The Space Shuttle era will come to its end quite literally later this month when NASA flies the last of its spaceworthy orbiters, Endeavour, from Cape Canaveral, Florida to its final destination: Los Angeles.
Once there, Endeavour will be paraded through the city streets for 12 miles then put on display at the California Science Center for all to see up close.
But before that, the orbiter will tour the U.S. on the longest ever such journey for the retiring craft — a three day odyssey kicking-off at dawn September 17 that will take the craft from the Kennedy Space Center’s Shuttle Landing Facility and over the following states and sites, as NASA announced Friday:
Mississippi (Sept. 17)
NASA’s Stennis Space Center in Hancock County (outside of New Orleans)
The Michoud Assembly Facility in New Orleans
Texas (Sept. 17)
Ellington Field near NASA’s Johnson Space Center (lands here Sept. 17, stays all-day Sept. 18)
Biggs Army Airfield in El Paso (Sept. 19)
New Mexico (Sept. 19)
White Sands Test Facility near Las Cruces
NASA’s Dryden Flight Research Center at Edwards Air Force Base in California
NASA’s Ames Research Center at Moffett Field, Calif. (Sept. 20)
Los Angeles (landing 11 a.m. PDT, final destination)
The final flight of Endeavour won’t be made under its own power, but as a giant piece of cargo, strapped to the back of a modified Boeing 747 NASA simply calls the “Shuttle Carrier Aircraft.”
Also on Friday, NASA posted a photo on Google Plus showing the Endeavour the first time it was attached to its ferry vehicle back in Palmdale, California in 1991, just after its construction was completed there, ready for delivery to the Kennedy Space Center.
The orbiter, also known by its designation OV-105 (Orbital Vehicle), flew 122,883,151 miles and spent 299 days in orbit on 25 different missions, NASA said. It was the official replacement for the doomed Challenger, which exploded in 1986, killing all seven crew members aboard.

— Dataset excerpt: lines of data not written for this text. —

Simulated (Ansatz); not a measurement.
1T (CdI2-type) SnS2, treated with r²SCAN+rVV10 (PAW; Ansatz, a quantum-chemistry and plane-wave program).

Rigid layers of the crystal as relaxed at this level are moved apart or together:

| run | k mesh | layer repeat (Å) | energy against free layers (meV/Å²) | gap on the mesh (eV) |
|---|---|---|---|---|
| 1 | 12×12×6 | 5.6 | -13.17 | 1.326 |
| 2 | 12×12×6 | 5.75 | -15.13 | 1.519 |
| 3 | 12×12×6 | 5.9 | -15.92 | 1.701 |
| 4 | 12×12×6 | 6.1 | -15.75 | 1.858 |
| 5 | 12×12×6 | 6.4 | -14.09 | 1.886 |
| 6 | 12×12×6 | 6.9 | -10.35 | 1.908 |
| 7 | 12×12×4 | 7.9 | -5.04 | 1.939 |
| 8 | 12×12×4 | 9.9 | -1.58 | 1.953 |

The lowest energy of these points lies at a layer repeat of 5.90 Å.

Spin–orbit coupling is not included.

Earlier this year, NASA used the same method to ferry two other retired orbiters: Space Shuttle Discovery was first flown in April from Kennedy Space Center over D.C. to the Washington-Dulles International Airport before being taken to the Smithsonian National Air and Space Museum’s Steven F. Udvar-Hazy Center in Chantilly, Virginia.
The Space Shuttle Enterprise, which was a prototype that never flew in space, was flown over New York and to John F. Kennedy airport in late April before being moved to the Intrepid Air and Space Museum, itself a decommissioned aircraft carrier.
The last remaining of NASA’s functional orbiters, the Space Shuttle Atlantis (also the last to fly into space) is being kept at NASA’s Kennedy Space Center Visitor Complex.